Independence Institute spokesman says AP got only a part of his point

  • 3 Comments
  • by: Jason Salzman

(Uh-huh – promoted by Colorado Pols)

If you were falling asleep while reading an Associated Press article Sunday about Colorado’s unions, this paragraph should have startled you into full consciousness:

“Ben DeGrow, an education analyst who studies teachers’ unions for the right-leaning Independence Institute in Golden, insists there is no organized movement to cripple unions in Colorado.”

Now hold on a minute, you’re thinking, DeGrow’s own organization has been leading an organized effort to cripple unions for years, especially by trying to cripple unions by stopping them from being able to automatically collect dues directly from state payrolls. (Recall Amendment 49 and similar potentially crippling efforts.)

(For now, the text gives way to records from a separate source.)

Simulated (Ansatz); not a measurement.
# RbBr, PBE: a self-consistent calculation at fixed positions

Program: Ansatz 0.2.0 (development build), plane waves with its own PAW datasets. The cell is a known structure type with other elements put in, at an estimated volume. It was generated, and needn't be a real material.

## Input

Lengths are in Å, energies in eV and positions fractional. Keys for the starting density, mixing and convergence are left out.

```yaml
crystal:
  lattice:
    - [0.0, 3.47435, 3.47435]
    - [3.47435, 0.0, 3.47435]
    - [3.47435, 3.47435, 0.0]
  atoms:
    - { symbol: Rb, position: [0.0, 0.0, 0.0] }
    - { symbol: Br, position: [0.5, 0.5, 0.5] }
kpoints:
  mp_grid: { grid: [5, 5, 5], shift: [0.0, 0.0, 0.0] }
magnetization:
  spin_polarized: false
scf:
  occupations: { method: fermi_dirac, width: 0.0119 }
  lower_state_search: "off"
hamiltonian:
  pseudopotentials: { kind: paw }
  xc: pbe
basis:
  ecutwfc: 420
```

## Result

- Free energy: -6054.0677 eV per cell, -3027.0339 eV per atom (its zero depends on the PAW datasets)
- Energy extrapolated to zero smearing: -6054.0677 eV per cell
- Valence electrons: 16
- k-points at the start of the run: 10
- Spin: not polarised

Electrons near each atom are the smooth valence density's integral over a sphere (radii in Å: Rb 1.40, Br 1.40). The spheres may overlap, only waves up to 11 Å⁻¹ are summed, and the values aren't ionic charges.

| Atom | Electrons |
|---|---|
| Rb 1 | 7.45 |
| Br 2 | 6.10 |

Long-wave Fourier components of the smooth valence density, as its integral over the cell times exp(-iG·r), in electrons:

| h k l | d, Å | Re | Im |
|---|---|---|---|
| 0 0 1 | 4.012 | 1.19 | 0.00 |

Asked about this via email, DeGrow wrote:

“I don’t recall the AP reporter or anyone asking me about the existence of ‘an organized movement to cripple unions in Colorado.’ I told her that unions in general, and public employee unions in particular, are neither as strong nor as pervasive here in Colorado as they are in Wisconsin, and that for various reasons we’re not going to see the same kind of law as SB 11 proposed in Wisconsin (a bill that impacts a large share of public employee unions, and has nothing to do with private employee unions).”

I asked DeGrow if the AP misquoted him. He wrote:

“I’m not sure if it can be considered a misquote since there are no quotation marks, but as written it certainly misses the point of our discussion as I see it. The reporter and I primarily discussed public employee unions, a distinction I was careful to make, one that I elaborated on in a blog post last week for Ed News Colorado.

DeGrow wrote me that another sentence in the AP story, which was widely distributed, “captured a part” of his point. That sentence was:

“DeGrow pointed out that Colorado employees already contribute to their pension funds, a major area of contention in Wisconsin, and that Colorado’s 42 teachers’ unions bargain locally, not on a state level.”

As to whether the Independence Institute is an organized movement, trying to cripple unions, DeGrow wrote me:

“First, I don’t know who would consider the Independence Institute ‘an organized movement.’ Second, the I.I. has researched, written and advocated for greater accountability from public employee unions. Third, the I.I. always has upheld employees’ rights of free association and free speech, by attempting to protect people from having their money taken involuntarily and then used to support causes which they do not personally support. What would the implications be of equating that view with ‘crippling unions’?

Amendment 49 and related initiatives promoted by the I.I. were designed to create a level playing field by preventing any group, including public employee unions, from using government payroll systems as a means of dues collection. Nothing in these proposals would end the ability of a union or any other group to collect dues freely from supporting members.”

Follow Jason Salzman on Twitter @bigmediablog.

Comments

3 thoughts on “Independence Institute spokesman says AP got only a part of his point

  1. It sounds like he is saying that the meaning of the following depends on what the meaning of “is” is:

    “Ben DeGrow, an education analyst who studies teachers’ unions for the right-leaning Independence Institute in Golden, insists there is no organized movement to cripple unions in Colorado.”